A powerful storm system described by forecasters as the "storm of the decade" is expected to whip up large and dangerous surf along the Bay Area's coastline Thursday through Saturday, CBS San Francisco reports.

A west-northwest swell generated by a storm system in the Gulf of Alaska is expected to arrive by Tuesday as an area of low pressure develops 400 miles west of San Francisco Wednesday night.

Seas from the developing system will combine with the distant swell and build to 15-18 feet. Mavericks at Half Moon Bay is likely to see some of the largest waves reaching as high as 27 feet during high tide. Stinson Beach and Ocean Beach could see 11 to 18-foot waves.

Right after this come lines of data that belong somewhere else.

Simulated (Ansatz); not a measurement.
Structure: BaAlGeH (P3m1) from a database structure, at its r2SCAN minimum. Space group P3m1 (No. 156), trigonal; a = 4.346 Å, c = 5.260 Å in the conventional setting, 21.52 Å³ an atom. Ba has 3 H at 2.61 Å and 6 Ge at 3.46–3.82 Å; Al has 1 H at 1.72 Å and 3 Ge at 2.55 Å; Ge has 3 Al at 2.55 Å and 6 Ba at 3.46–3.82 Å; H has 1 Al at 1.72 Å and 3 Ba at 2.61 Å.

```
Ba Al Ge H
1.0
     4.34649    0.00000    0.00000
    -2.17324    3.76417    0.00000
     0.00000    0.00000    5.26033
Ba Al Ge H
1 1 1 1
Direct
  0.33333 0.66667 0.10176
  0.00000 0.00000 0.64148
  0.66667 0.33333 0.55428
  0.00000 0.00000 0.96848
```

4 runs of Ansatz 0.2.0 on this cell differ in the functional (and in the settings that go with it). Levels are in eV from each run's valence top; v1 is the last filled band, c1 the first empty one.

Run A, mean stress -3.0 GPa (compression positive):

High tide on Wednesday will be at 2 a.m. and 12:38 a.m., Thursday at 2:40 a.m. and 1:12 p.m., and Friday at 3:19 a.m. and 2:02 p.m.

The National Weather Service issued a high wind and flash flood warning in preparation for the storm.

The Associated Press reports that authorities are warning motorists to avoid driving through standing water; stay clear of outside roadway lanes, especially at night; keep headlights on at all times; and drive slowly to prevent hydroplaning.

The Bay Area can also expect strong winds that could uproot trees, down power lines and cause flooding and mudslides.

Weather service officials are predicting strong winds will begin late Wednesday and last through Thursday night. Winds are expected to reach 20 to 35 mph from the south with gusts of up to 50 mph expected along the coast and mountain ridges.

The North Bay and the Santa Cruz Mountains can expect the heaviest rainfall with 2.5-5.5 inches of rain likely.

The immediate area surrounding San Francisco Bay can expect 1.5 to 3 inches of rain. Inland areas and the Monterey Bay area can expect 1 to 2 inches of rain, with the Santa Lucia Mountains expecting 2 to 4 inches.